3 Commercials Using Obscure Kinks’ Songs That I’d Really Like To See

For the fourth time in recent memory, a huge corporation has attempted to launch an ad campaign using a relatively obscure Kinks’ tune. First it was Hewlett Packer in 2004 using “Picture Book” to advertise their digital cameras and printers. Then it was Target using “Everybody’s a Star” in 2007 to advertise the Converse One Star brand. Then IBM quickly joined the fray, using “I’m Not Like Everybody Else” to advertise God-only-knows-what. Now, since the beginning of this year’s football season, I can’t watch a single game without being visually assaulted by this:

Every time it comes on (seemingly every commercial break), my wife comments on how weird the creature looks, and my 18-month-old daughter runs screaming from the room in terror. (Yeah, I know, every hour of television before the age of two contributes to the risk of A.D.D. – but football isn’t really TV, right?)

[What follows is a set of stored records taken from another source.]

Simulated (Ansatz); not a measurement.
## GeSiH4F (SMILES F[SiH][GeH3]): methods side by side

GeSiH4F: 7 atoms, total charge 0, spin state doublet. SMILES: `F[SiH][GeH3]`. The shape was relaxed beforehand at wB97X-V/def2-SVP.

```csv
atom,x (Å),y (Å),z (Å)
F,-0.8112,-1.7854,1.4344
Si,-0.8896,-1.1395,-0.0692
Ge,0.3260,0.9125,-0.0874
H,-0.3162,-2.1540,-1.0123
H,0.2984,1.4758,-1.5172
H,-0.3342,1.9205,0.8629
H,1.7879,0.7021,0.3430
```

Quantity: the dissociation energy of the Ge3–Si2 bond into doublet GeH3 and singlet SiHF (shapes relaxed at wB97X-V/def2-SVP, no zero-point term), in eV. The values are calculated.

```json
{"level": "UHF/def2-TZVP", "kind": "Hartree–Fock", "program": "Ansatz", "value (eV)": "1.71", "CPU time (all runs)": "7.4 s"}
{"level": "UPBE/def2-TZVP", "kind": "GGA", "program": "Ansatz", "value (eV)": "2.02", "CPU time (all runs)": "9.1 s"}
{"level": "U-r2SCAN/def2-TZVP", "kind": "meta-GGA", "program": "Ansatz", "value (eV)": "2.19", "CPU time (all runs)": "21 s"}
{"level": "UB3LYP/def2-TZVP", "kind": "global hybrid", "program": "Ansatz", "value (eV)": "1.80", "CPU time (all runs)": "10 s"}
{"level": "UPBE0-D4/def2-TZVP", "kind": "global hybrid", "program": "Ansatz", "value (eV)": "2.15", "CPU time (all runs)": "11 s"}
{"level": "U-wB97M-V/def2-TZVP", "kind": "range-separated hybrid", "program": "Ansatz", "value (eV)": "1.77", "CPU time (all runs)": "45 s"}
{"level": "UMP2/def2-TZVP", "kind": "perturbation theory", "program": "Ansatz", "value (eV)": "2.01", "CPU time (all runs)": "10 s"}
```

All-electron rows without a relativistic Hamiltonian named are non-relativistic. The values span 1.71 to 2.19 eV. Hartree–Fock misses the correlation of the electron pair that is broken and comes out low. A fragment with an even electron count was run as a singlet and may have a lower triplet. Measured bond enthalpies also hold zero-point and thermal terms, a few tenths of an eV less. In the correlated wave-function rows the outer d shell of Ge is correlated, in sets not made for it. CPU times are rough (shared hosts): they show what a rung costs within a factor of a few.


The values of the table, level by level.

As always, the marketers are onto us. They know that using “You Really Got Me”, or “Lola”, or even “Sunny Afternoon”, would peg the corporations they shill for as out-of-touch posers. Those are our parent’s Kinks tunes. The cohort of people (me and my friends) who are now buying new cars, or new digital camera, or a new whatever-it-is-that-IBM-sells prefer to pretend we’re still cool by retaining an extensive knowledge of the back catalogue of quirky rock.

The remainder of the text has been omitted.